Can we please get 45 seconds in timed practice, at least for languages with non-Latin keyboards? I have lost so many practice rounds to typing the correct answer in the wrong language and either wasting time deleting my answer or getting marked wrong because I didn't catch myself. Even if I become a fluent touch typist in my target language, switching keyboards will be a problem.
Also, Russian has really long words, like удовольствием, which I simply can't type in 30 seconds while I'm still learning the keyboard layout (yes, I'm still learning the keyboard layout after almost 2 years or Russian practice).
psionpete is right--until you can touch-type well on whichever keyboard layout you are using, do the non-timed practice. For those who do know the keyboard, 45 seconds would not really amount to timed practice very often.
If you've been struggling for two years, try working on learning to touch-type in Cyrillic as a skill all by itself. Once you've mastered it, Duo will be so much easier in Russian! It does not take very long, and it's a real ego boost when you have mastered it, besides. Try sites/apps like these:
- vse10--look in the upper lefthand corner for ratatype, an English equivalent
- keybr.com--this is really great for practice
- klavaro--a download to learn and practice offline
- keyboard racer
- a cool typing game
- free "games"
And/or ask for advice if you grind to a halt. FWIW, I learned to type on the standard Cyrillic keyboard just using a text editor, which you could also do, if you like, but some of the above look fun for learning and are great for practice.
For the website (any OS) and handhelds, switching keyboards generally can be setup so as to require no more than a keystroke or two and is not a problem.
Which keyboard layout are you using, by the way--standard or "phonetic"? See shady_arc's explanation.
I'm a big fan of timed practice. I, frankly, don't think untimed practice is a viable replacement. Obviously others aren't necessarily going to agree with me on that. Whatever; what works for them works for them.

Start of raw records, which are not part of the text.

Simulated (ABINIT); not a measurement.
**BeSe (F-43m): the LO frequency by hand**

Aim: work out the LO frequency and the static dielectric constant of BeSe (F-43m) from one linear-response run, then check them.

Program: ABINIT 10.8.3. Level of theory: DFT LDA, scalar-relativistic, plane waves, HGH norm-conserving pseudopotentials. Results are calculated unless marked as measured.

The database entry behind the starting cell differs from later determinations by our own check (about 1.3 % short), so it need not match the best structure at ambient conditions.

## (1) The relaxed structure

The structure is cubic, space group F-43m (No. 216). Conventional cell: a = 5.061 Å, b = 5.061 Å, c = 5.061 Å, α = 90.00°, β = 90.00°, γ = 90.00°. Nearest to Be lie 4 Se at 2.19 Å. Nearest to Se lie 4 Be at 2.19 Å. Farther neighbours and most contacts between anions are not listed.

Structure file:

Since probably about the only people actively learning Russian on Duolingo who have anything like their normal typing speed on the Cyrillic keyboard are speakers of Bulgarian, Macedonian, and Serbian, I do think it would be more than appropriate for the time increments to be larger to reflect that. I doubt a uniform 45 seconds is the right amount; it should vary just like it does not in keeping with the length of the sentence, but just vary over a higher range.
I probably know at least 98% of the content of the Russian tree by now, and I still struggle with timed practice using the authentic keyboard configuration. I can do it, but not reliably, and I frequently end up just skipping a couple of the questions that would involve Russian typing just b/c I know I don't have enough time.
I'll venture another opinion guaranteed not to get universal plaudits: I would encourage those starting out to put off worrying about the authentic keyboard layout. The value I personally have gotten from timed practice and just being able to type in a way that feels normal makes the substantial time I spent with the phonetic keyboard look like the right choice to me. At the margin I probably stayed with it too long, but I had quite the number of false starts trying to learn the normal layout. When I finally found what worked for me (i.e. actually plunking down the $20 for a dual-labeled keyboard and then hanging out in a reverse tree typing only Russian), I was up and running - albeit haltingly - in just a couple hours. However, I'm still, completely unsurprisingly, at nowhere my Latin-keyboard typing speed in Russian. (Note: I don't presume to advise you to forsake the authentic keyboard layout; I do think it's easier to handle with a firmer knowledge of Russian, but you would undoubtedly lose some of the progress you have made learning the normal layout. I have noticed that returning to the phonetic layout when I'd like a bit of very fast typing really isn't an option; it's not really fast anymore.)
But I don't think Duolingo should be having such a heavy thumb on the scales in that direction. I commiserate.